Areas of Seward were hit with severe flooding as heavy rain and high winds moved through the area over the weekend.
“Seward experiences a lot of flooding events, especially this time of year, but this one has come on fast and has led to water levels higher than we’ve seen in recent memory,” Dan Nelson, emergency manager for the Kenai Peninsula Borough, said.
Heavy equipment operators spent Friday and Saturday repairing the berms along Sawmill Creek, Salmon Creek, Lost Creek, Japanese Creek and Kwechak Creek, which had been damaged or washed away as a result of the rising waters, Nelson said.
In a video posted to the KPB Alerts Facebook page at 1:20 p.m. Saturday, Bud Sexton with the Office of Emergency Management showed the extent of the flooding that occurred at Kwechak Creek, which prompted OEM to put residents of Bruno Road into “ready status,” preparing them for potential evacuation.
“If you take a look at this levee system right here, this, to give you a perspective, was about 25 feet wide this same time yesterday,” Sexton said in the video. “And it was taller than I am right here. So that’s how much sediment was washed out from late yesterday (Friday) overnight.”
The rain did not let up on Saturday, which Nelson said makes the job of the heavy equipment operators more difficult.
“The frustrating thing is losing all the work that you’ve done overnight,” Nelson. “You can come back to an area in the morning that you spent the whole day repairing, and it’s like you didn’t do any work at all.”

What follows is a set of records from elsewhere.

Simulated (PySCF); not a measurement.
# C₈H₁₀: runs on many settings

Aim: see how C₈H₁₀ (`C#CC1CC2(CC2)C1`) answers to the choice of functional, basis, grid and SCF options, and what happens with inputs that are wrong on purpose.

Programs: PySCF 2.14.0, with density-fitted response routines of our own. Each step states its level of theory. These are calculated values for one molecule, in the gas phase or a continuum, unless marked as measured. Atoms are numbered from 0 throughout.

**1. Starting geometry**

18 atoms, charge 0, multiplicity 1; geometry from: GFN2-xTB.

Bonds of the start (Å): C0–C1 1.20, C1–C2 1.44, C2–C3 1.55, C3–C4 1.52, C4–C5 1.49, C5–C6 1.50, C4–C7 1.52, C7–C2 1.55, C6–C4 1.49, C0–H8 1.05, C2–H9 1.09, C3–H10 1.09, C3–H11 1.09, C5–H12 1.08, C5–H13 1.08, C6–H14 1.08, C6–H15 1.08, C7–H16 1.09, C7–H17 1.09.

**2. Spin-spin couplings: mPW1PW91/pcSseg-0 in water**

Seward is located in an alluvial fan, which means that gravel and sediment is constantly accumulating in the waterways as it flows down from higher altitudes. Because of this, Nelson said the main goal of the heavy equipment operators is to remove the excess sediment from the waterways while also building up the berms that are eroding as the flooding occurs.
No major damage, injuries or evacuations have been reported as of Saturday, but Nelson said that residents of Seward should be constantly monitoring conditions in their area, especially if living near a creek or body of water, and be prepared to evacuate if necessary.
“Make sure you have a full tank of gas and a bag packed,” Nelson said.
In video posted at about 5:30 p.m., Sexton provided an update from the Box Canyon.
“If you take a look around, you can see that there is still a substantial amount of water pouring through the Box Canyon area and all throughout Seward,” Sexton said. “So we continue to have heavy equipment operators all throughout the Seward area … that are really making a difference.”
Initially, the flooding caused Dieckgraeff Road — which leads to the transfer site in Seward — to be inaccessible. Dumpsters were placed in the city lot adjacent to Dieckgraeff Road on Friday. Nelson said Saturday evening that, while the road is technically open, it has sustained damage. Nelson recommended continuing to use the dumpsters in the city lot for the next few days until repairs can be made.
As of 7 p.m. Saturday, Nelson said that the water levels had begun to recede in some areas, but there was still plenty of movement happening. Additional machinery will be brought in Sunday morning to continue repair and mitigation work that Nelson said will be similar to what was done Saturday.